Plug-in countertop dispensers: Reliable, but the cord locks you into one outlet location and most bathroom sinks don't have a free outlet within reach. Useful at a kitchen prep sink, not for a typical vanity.

Manual pump dispensers: Zero electronics to fail, but you give up the no-touch hygiene case entirely. If you don't care about touchless, a $5 ceramic pump from a department store will outlast any sensor unit in this guide.

"Smart" dispensers with app pairing: The app rarely improves daily use and adds another battery-draining radio. We dropped every unit that required pairing to a phone for full functionality.

Generic Amazon dispensers under $12: The pumps fail within four to six months in our experience across similar test rounds. We've stopped including no-name listings without a verifiable brand contact or warranty path.

Frequently Asked Questions

How long does a rechargeable soap dispenser actually last between charges?

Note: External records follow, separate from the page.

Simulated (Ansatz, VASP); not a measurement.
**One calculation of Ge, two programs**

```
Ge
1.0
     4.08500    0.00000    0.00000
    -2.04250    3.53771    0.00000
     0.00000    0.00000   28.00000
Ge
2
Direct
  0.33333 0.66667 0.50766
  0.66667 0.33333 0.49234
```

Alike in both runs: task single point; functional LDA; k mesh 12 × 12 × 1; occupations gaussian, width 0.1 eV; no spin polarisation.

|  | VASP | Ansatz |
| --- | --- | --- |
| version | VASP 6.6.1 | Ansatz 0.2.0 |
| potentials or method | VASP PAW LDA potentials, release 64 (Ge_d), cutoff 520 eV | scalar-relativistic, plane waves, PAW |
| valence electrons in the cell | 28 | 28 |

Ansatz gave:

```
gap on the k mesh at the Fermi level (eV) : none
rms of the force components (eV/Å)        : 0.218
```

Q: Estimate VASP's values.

Manufacturer claims of "three months on a single charge" assume around five dispenses per day. A two-adult household with a single bathroom should expect four to six weeks between charges in real use. A family of four hitting the sink fifteen-plus times a day will charge every two to three weeks. The 1800 mAh GURITHE unit in this guide held its charge longest in our testing; the 1500 mAh SUNLY was about three weeks for the same usage pattern.

Will these work with foaming soap or only liquid soap?

Most rechargeable dispensers, including five of the seven in this guide, are tuned for liquid hand soap and dish soap. Pouring foaming soap straight in will work but you won't get the foam — you'll get an underpowered stream of pre-diluted liquid. The DODO MEKIA in this guide is the foaming-specific pick; it ships geared for the lower-viscosity foaming-soap formula and produces actual foam. If you want one unit to handle both, dilute liquid soap roughly 1:4 with water for the foaming model, or accept liquid-only dispensing for the others.

Are they actually waterproof, or just splash-resistant?

IPX5, which is the highest rating in this guide and applies to four of the seven units, means the housing resists splashes and low-pressure water jets from any direction. It does not mean submersible. The two failure points on every unit are the IR sensor window and the charging port. Keep both dry — never charge a unit that's wet, and wipe down the sensor area when you wipe down the sink — and the IPX5 rating handles everything else a bathroom can throw at it.

USB-C versus Micro-USB — does it really matter?

Yes, more than you'd expect. USB-C means you charge the dispenser with the same cable as your phone, earbuds, or laptop — a cable that's already on your nightstand or in a drawer. Micro-USB cables are increasingly rare; if you lose the one in the box, you'll spend ten dollars on a replacement that you'll lose again before the next charge cycle. Six of the seven units here are USB-C; the simplehuman uses a proprietary magnetic puck, which is its own ecosystem question.

How do I refill them without making a mess?

Refill discipline is the difference between a dispenser that lasts three years and one that fails in nine months. Pour the soap into the reservoir, not over the pump or sensor. Wipe the rim before you screw the cap back on, because dried soap on the threads is what eventually seizes the lid. For thick or fragranced soaps, dilute with about ten percent water — the pump moves the fluid more easily and the nozzle is less likely to clog. The DODO MEKIA and GURITHE units have wide-mouth refill openings that make this easier; the OHIFAST units in this guide use a narrower mouth and benefit from a small funnel.